White House national security communications adviser John Kirby said Sunday the United States is looking to set an in-person meeting with Israeli officials in the “next week or so” after a virtual meeting took place this past week.
The meeting comes after Israeli Prime Minister Benjamin Netanyahu canceled an initial plan for an Israeli delegation to travel to the U.S. to meet with counterparts about the operation in Rafah.
“We had a virtual meeting last week. We expect to have an in-person meeting with Israeli counterparts in the next week or so. We’re still narrowing down the schedule,” Kirby said in an interview with CBS News’s Margaret Brennan on “Face the Nation.”
Netanyahu canceled the delegation after the U.S. abstained from a U.N. Security Council resolution calling for a Gaza cease-fire during Ramadan, leading to “a lasting sustainable” cease-fire. The resolution also demanded the “immediate and unconditional release of all hostages.”
Israeli and U.S. officials subsequently held a virtual meeting this past week, and a U.S. official said at the time, “We anticipate follow up meetings in person following additional work by expert teams.”
On Sunday, Kirby referenced the plan for the forthcoming meeting, saying, “We hope to be able to present in more detail, our thinking, some of our alternatives, the kinds of things that we want them to learn from our own experiences, about how to do operations of this regard.”

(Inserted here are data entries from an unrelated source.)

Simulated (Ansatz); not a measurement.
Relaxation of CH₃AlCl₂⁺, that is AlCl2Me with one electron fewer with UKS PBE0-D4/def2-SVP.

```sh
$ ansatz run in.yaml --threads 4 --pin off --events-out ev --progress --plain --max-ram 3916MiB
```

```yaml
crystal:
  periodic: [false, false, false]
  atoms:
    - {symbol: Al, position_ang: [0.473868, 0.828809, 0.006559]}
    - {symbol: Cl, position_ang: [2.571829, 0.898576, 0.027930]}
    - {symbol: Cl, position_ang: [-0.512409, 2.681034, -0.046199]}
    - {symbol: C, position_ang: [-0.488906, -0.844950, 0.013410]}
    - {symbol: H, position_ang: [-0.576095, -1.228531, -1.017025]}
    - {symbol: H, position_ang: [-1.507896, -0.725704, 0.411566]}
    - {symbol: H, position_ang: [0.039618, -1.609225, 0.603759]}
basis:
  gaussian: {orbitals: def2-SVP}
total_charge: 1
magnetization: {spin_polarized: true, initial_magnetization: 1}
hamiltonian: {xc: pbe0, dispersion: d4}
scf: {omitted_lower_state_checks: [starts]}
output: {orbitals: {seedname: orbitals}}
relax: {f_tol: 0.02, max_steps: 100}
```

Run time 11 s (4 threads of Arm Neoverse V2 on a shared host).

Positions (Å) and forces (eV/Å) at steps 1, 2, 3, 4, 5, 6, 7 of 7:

When Israeli officials canceled the planned delegation to the U.S., Kirby responded at the time by saying the White House was “perplexed” by that decision. He said the White House’s abstention to the U.N. resolution was not a shift in its policy.
“A couple of points that need to be stated and in fact, restated. No. 1, it’s a nonbinding resolution. So, there’s no impact at all on Israel and Israel’s ability to continue to go after Hamas,” Kirby said at the time. “No. 2 … it does not represent a change at all in our policy. It’s very consistent with everything that we’ve been saying we want to get done here. And, we get to decide what our policy is.”
“The prime minister’s office seems to be indicating through public statements that we somehow changed here. We haven’t, and we get to decide what our policy is. It seems like the prime minister’s office is choosing to create a perception of daylight here when they don’t need to do that,” he added.